Trip Report





Birding Group in Forest

Venture to Michigan:
In Search of the
Kirtland's Warbler
June 8 -15, 2012




It was very hot when we arrived in Detroit, or to be more honest, the town of Romulus. This was supposed to be the cool north, but thankfully the predictions were for cool weather ahead of us for our Michigan tour. One small surprise upon our arrival was that our hotel was being remodeled while we were there, but while the lobby and parking lot were quite the mess; our rooms were new and very nice indeed - phew!

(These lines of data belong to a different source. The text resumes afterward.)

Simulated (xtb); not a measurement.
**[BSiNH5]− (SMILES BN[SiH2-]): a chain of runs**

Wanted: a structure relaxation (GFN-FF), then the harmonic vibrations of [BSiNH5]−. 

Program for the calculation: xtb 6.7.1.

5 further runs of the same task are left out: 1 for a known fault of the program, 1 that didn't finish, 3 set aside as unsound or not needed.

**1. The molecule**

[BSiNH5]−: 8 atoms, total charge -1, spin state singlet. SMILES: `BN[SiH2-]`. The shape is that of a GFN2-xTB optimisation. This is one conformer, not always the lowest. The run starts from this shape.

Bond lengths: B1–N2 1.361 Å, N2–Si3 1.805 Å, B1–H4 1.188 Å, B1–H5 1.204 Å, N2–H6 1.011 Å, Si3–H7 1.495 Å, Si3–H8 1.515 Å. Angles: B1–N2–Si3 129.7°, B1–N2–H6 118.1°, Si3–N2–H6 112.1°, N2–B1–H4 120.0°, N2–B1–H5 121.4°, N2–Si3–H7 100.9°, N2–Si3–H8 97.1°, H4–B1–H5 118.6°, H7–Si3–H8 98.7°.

We started the tour with a stop at a new spot for us - the Lower Huron Metropark. This section of a larger park system was very nice indeed with sycamores lining the slow moving river and a mosaic of forest, shrubs and open meadow ecosystems. Red-headed and Red-bellied Woodpeckers called and flew across the river and Warbling Vireos sang their complicated songs from the tall cottonwoods. This habitat was unlike anything we would see farther north as we headed towards jack pine and boreal spruce-fir forests. There were several birds, like Tufted Titmice and Yellow-throated Vireo that we would not see again as we started to drive north towards Grayling, Mio and our appointment with the Kirtland's Warbler. We drove through several rather dull suburbs as we travelled northwest of Detroit, looking for the elusive grocery store amidst growing sprawling clusters of shops. Well we went organic today and filled the van with a great selection of veggies, nuts and other good picnic goodies designed to keep us going for the next week.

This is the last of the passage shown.